April 21, 2009 at 6:44 am
I have a view that selects data from several tables and also contains two columns that are sub queries of two additional tables. The sub queries are expensive for performance. When I select from the view but do not select the sub query columns it appears that the subqueries are executed due to the execution time, which is what I expected. However, when I compare the execution plans for selecting from the base tables and selecting from the view (minus the sub query columns) the execution plans are identical and do not show the sub query execution. However the run time for selecting from the view would suggest that the sub queries are being executed even though they do not show up in the execution plan.
My questions are:
Are sub queries in views always executed even if their respective columns are not selected?

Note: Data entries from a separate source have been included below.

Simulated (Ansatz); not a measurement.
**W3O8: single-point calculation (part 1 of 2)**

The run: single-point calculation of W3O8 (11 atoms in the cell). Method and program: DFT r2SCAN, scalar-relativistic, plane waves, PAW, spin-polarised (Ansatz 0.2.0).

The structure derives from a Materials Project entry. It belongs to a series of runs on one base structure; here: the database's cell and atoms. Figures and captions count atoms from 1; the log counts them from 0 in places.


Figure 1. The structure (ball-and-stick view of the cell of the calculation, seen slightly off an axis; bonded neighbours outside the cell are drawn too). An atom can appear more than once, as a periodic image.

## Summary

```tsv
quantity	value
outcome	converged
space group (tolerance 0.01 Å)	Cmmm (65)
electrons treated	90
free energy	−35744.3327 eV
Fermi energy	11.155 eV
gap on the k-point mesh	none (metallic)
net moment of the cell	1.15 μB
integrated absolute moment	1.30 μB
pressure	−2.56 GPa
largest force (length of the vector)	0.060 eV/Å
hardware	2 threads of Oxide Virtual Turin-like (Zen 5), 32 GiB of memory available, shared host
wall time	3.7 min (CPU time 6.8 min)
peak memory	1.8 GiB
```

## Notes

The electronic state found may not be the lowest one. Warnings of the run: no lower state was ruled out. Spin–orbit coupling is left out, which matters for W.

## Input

If so, why does the sub query execution not show up in the execution plan for the query?
Are their any ways to turn off executing the sub query in a view if it is not selected?
Thanks in advance.
April 21, 2009 at 8:41 am
I would have to see the code to fully understand the issue. However, no, there's no way to selectively limit the query defined within a view. The query is going to run as you define it, including sub-selects even though you're not referencing those columns.
As far as identical query plans between the base tables and the view w/o the sub-query, again, I'd need to see the two queries that you're comparing, but if the query is different, you will get different execution plans.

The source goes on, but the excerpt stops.